UNITED STATES
SECURITIES AND EXCHANGE COMMISSION
Washington, D.C. 20549
FORM 8-K
CURRENT REPORT
PURSUANT TO SECTION 13 OR 15(d)
OF THE SECURITIES EXCHANGE ACT OF 1934
Date of report (Date of earliest event reported): August 17, 2016 (August 12, 2016)
MURPHY OIL CORPORATION
(Exact name of registrant as specified in its charter)
Delaware | 1-8590 | 71- 0361522 | ||
(State or other jurisdiction of incorporation) |
(Commission File Number) |
(I.R.S. Employer Identification No.) | ||
300 Peach Street P.O. Box 7000, El Dorado, Arkansas |
71730-7000 | |||
(Address of principal executive offices) | (Zip Code) |
Registrants telephone number, including area code 870-862-6411
Not applicable
(Former Name or Former Address, if Changed Since Last Report)

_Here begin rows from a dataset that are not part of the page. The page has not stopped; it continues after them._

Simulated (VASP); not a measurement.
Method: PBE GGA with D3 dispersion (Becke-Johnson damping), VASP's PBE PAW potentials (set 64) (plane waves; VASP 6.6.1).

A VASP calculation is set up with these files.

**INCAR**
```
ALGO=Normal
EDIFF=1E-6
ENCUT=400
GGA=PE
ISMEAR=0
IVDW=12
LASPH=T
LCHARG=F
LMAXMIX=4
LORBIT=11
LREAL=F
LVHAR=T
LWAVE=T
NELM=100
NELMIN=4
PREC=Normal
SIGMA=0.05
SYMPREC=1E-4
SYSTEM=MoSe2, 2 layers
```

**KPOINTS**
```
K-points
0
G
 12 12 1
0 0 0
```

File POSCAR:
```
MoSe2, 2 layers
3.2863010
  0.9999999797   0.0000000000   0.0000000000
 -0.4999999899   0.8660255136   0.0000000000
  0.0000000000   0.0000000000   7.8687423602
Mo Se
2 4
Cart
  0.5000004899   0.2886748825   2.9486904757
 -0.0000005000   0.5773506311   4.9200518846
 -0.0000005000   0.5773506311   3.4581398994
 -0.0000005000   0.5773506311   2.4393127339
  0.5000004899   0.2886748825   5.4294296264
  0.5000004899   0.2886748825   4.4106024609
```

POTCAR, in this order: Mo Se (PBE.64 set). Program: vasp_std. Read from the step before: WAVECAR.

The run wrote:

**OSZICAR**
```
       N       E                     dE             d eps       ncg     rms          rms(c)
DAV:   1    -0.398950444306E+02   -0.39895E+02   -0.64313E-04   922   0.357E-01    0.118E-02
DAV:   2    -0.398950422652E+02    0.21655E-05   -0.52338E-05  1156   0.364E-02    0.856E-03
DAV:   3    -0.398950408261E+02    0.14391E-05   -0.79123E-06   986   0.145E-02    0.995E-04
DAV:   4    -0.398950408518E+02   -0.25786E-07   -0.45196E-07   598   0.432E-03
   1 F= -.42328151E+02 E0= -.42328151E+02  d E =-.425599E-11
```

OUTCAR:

Check the appropriate box below if the Form 8-K filing is intended to simultaneously satisfy the filing obligation of the registrant under any of the following provisions (see General Instruction A.2. below):
¨ | Written communications pursuant to Rule 425 under the Securities Act (17 CFR 230.425) |
¨ | Soliciting material pursuant to Rule 14a-12 under the Exchange Act (17 CFR 240.14a-12) |
¨ | Pre-commencement communications pursuant to Rule 14d-2(b) under the Exchange Act (17 CFR 240.14d-2(b)) |
¨ | Pre-commencement communications pursuant to Rule 13e-4(c) under the Exchange Act (17 CFR 240.13e-4(c)) |
Item 8.01. Other Events
On August 17, 2016, Murphy Oil Corporation (the Company) closed an offering of $550,000,000 aggregate principal amount of its 6.875% Notes due 2024 (the Notes). The Notes were offered and sold pursuant to a Terms Agreement (the Terms Agreement) dated August 12, 2016 (incorporating the Underwriting Agreement Standard Provisions dated August 12, 2016) among the Company and J.P. Morgan Securities LLC, as representative of the several underwriters named therein (the Underwriters), under the Companys automatic shelf registration statement (the Registration Statement) on Form S-3 (File No. 333-207463), including a prospectus dated October 16, 2015 and a prospectus supplement dated August 12, 2016. The Terms Agreement contains customary representations, warranties and covenants of the Company, conditions to closing, indemnification obligations of the Company and the Underwriters, and termination and other customary provisions.
The Notes were issued under an indenture dated May 18, 2012 (the Base Indenture) with U.S. Bank National Association, as trustee, as supplemented by the third supplemental indenture dated August 17, 2016 (the Supplemental Indenture, and together with the Base Indenture, the Indenture).
The Notes bear interest at the rate of 6.875% per annum. Interest is payable on February 15 and August 15 of each year, beginning February 15, 2017. The Notes will mature on August 15, 2024. The Company may redeem the Notes, in whole or in part, at any time at the applicable redemption prices, as set forth in the Indenture. In addition, the Indenture contains restrictions on the ability of the Company and its subsidiaries to incur liens, enter into sale and leaseback transactions and merge or consolidate or sell or convey all or substantially all of its assets, as well as restrictions on the ability of the Companys subsidiaries to incur indebtedness.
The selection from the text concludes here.